A grown man moving in with his parents is unhealthy for both the grown man and his parents.
I set aside special circumstances (unable to work due to disability, plugging a gap around a move, a divorce, a relocation, etc).
I understand your point, but it’s all relative today.
It’s also unhealthy to be unable to afford to live comfortably, to have a car that’s “found on road dead” and in the shop monthly, to not have some breathing room with bills, to have a credit score in the toilet, to not have some savings in the bank, and to not be able to buy healthy food at the supermarket, etc.
I moved out of my house at 18 and DH 23, and we made it work. That was in the early 80s. Times were different then. Regardless, it would’ve been beneficial long-term for us to save more by living at home first, but that wasn’t possible for me, so we got our own place. I wish things could’ve been different for us, but they weren’t. So BTDT.
Where we live, apartments are now crazy expensive, like $2000-3000/month.
And the average home price where we live is $800,000+
We’re not interested in moving somewhere else, so we have to make it work.
We want our kids to be able to BUY something of their own, not pad someone else’s pockets and never be able to save enough to get their own places, as prices are rising.
My DD is a college grad, works FT, is almost halfway through her master’s, has a good chunk of change put aside for a down payment for her own place, and has been stocking up on things for her own home, as well.
DS is also a college grad, working FT, had to take an additional course this year for his job of choice, and is waiting to take the licensing exam for that. Once done, he’ll be in the job he wants soon afterward.
He’ll also be saving for something to buy.
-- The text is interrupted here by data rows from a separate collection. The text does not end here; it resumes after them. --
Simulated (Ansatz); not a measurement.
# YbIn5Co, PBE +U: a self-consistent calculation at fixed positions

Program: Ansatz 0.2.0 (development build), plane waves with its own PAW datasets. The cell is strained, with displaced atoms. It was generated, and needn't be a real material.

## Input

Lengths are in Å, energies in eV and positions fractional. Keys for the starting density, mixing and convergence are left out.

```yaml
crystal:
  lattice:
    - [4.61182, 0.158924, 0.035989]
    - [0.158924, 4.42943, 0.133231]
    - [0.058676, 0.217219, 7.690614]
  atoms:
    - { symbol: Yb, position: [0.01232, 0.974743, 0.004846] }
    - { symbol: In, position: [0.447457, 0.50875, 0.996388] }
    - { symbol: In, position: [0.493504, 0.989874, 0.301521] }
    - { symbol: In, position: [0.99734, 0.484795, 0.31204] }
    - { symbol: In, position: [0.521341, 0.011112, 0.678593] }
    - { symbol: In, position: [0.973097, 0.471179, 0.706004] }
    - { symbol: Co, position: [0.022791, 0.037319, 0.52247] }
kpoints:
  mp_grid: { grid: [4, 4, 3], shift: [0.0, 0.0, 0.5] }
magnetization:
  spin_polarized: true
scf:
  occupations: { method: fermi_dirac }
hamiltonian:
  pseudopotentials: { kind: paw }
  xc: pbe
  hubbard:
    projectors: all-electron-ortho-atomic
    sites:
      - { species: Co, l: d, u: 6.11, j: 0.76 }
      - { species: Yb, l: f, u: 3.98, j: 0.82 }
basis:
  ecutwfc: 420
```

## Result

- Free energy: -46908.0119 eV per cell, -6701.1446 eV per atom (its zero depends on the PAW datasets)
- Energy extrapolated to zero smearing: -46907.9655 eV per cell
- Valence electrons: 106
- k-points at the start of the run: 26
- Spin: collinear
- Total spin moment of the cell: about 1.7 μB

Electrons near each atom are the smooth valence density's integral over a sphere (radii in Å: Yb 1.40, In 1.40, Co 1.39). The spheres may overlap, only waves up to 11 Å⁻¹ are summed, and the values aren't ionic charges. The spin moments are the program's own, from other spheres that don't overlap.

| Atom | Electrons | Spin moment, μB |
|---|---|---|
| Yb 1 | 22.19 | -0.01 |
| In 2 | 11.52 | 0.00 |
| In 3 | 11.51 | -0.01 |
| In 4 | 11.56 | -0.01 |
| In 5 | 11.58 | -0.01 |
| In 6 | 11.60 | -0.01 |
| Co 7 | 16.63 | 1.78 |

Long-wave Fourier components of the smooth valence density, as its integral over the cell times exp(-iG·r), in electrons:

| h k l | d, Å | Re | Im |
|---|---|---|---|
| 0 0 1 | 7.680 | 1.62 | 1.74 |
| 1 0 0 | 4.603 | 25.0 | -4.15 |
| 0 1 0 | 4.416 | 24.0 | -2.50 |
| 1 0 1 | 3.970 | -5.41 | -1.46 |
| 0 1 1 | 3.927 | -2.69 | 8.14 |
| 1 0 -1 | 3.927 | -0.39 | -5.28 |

We feel it would be dumb for them to be paying rent, at those costs, when they can live comfortably with us where we live. They each pay room and board, as well as their bills, drive decent cars, and help out around the house. Both also helped care for my elderly mother for many years, through her passing, when she lived with us, too. I can never repay them for that, but, to us, this is what families do. I don’t think they’re missing out on much, they have all the comforts of home and their boyfriend/girlfriend are welcome to stay over. We’re all adults. We are used to having an inter-generational home and it works for us. I do think that more people will be doing that as costs continue to skyrocket everywhere.